Where were you...when the lights went out?

I am not politically correct when it comes to 911. In China, it is always the day after Teacher's Day, the major September 10 holiday that every schoolchild observes. People are aware of the American day of horror here in some part because the date matches our emergency services dialing digits, but it is no more memorialized here than May 12, 2008 or The Mukden Incident is in the West.

September Eleventh is, for sure, a day that changed everything for everybody everywhere, but outside of the extraordinarily beautiful new building that is arising in downtown New York, I am not really on board with its glorification as Patriot Day (we already have a Patriots' Day in Massachusetts on April 19, which honors another guerrilla action whose actual events were clouded with smoke from muskets, albeit not powdered buildings and airborne secured transactions or financial instruments of destruction). Nobody knows who fired the "shot heard round the world" just like nobody knows who dropped those buildings or quite how. Reasonable people--the type who think theories of evolution and anthropogenic climate change are highly likely--probably can agree that freedom-hating psychopaths--nineteen pathetic men, some of whom were likely prone to un-Islamic behavior*--played an instrumental role.

I have friends who were personally affected by the tragedies of 2001. The brother-in-law of one old friend was among those for whom the bells toll. Last month, I was still deeply moved, as anybody else would be, by the pieces of fire engine door that I saw on display at a one-engine fire hall in Manhattan. Still, I refuse to join the noise around this macabre "holiday"...except with this ornery post.

September Eleventh is really the day that America joined the rest of the world in realizing that organized acts of sedition and terror can happen anywhere, that you can never be safe from bat-shit crazy mofos or fundamentalists. If the stock exchange was in Oklahoma City, we might have collectively awoken to this reality at least a few years sooner.

It was eerie in 1999 to emerge on a beautiful day from a Parisian subway station to see gendarmes with serious firepower protecting the citizenry from who knows what, but this had already been a reality in much of Europe for decades. We were lucky to be late to the party. It was sad to see the same display of force outside (and inside) Penn Station on August 29, 2013. Twas just downright unnerving to ask a paramilitary policewoman with a semi-automatic rifle how to find the little boys' room.

As somebody whose foreign national girlfriend accidentally "smuggled" Cutter Sark Chardonnay onto a trans-continental flight, I am skeptical of how much TSA; the PATRIOT Act; and all the other expensive, freedom-robbing projects of our government have made the world a better place to live...or safer. My friend Roger snarked it best on Facebook today, "ABQ -> BWI -> MHT. Light-medium grope, no supervisor watching. I could have snuck a handgun through that screen at least three different ways. Feeling safer now?"

Selfishly, perhaps I just hate that five days after my birthday in the best weather month of the year has turned into our nation's new JFK assassination moment on steroids. (I also know where I was when I heard that Jerry Garcia died, man, and I bet I am not alone.)

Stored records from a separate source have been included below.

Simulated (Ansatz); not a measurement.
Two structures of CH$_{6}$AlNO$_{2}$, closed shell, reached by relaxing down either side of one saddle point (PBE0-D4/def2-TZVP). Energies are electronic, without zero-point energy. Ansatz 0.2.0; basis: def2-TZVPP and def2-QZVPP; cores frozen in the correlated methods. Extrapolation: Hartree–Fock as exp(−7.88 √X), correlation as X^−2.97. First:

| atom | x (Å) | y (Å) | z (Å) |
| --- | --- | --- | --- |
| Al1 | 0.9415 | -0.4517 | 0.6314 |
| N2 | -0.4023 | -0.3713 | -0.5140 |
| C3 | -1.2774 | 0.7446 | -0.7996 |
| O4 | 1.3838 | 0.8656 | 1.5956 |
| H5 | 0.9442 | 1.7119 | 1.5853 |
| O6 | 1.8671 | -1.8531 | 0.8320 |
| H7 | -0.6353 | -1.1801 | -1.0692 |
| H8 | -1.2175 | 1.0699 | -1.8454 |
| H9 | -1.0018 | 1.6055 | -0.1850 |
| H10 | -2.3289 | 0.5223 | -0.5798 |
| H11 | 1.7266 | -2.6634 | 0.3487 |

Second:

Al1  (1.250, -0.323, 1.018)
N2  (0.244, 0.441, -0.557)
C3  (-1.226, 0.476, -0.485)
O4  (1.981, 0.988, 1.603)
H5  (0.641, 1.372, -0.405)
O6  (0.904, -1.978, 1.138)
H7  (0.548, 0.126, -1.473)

Another rip in the azure canvas wins my nomination for a national day of remembrance. I prefer to focus on The Challenger explosion as the seminal event for my generation of Americans. Aside from most recently being from Concord, NH, which was home to Christa Macauliffe and now a primary school named in her honor, I see this 1986 disaster as equally symbolic of the fallibility of our military-industrial complex (and humans, generally), but also of some more powerful and positive aspects of our national demeanor that are in need of glorification: curiosity, pursuit of knowledge, and selfless service. Failure of the O-rings, while not universally accepted, is rather less disputable than why the buildings fell the way they did. With The Challenger event we avoid the falderal of whodunnit and how, which allows us to focus more precisely on the more important question: How do we make sure it does not happen again? Of course the answer is we cannot. My hyper-rational conclusion is that we cannot avoid tragic accidents or purposeful acts entirely so we ought to just love each other as best we know how and enjoy life.

I challenge you to join me on miserably cold January 28--"Challenger Day"--to honor the seven astronauts and remember the shattered dreams of millions of schoolchildren who watched that mesmerizing explosion again and again. If we need this kind of psychic holiday to memorialize tragedy that was, albeit, met by an "E. pluribus unum" coming together of fellow countrymen and women, this is the date I would set aside for a speech if I were the "Leader of the Free World." This is Obama's schedule today: President's Schedule. This was his schedule last January 28: President's Schedule. This is not a poor reflection on him or his schedulers, but on our warped national priorities and devolving national story. Let's take it back!



* A cottage industry has arisen around 911 myth busting (and rumor-mongering).

N.B. "Where Were You When the Lights Went Out" is a reference to the 1965 New York City blackout and was the name of a subsequent film starring Doris Day.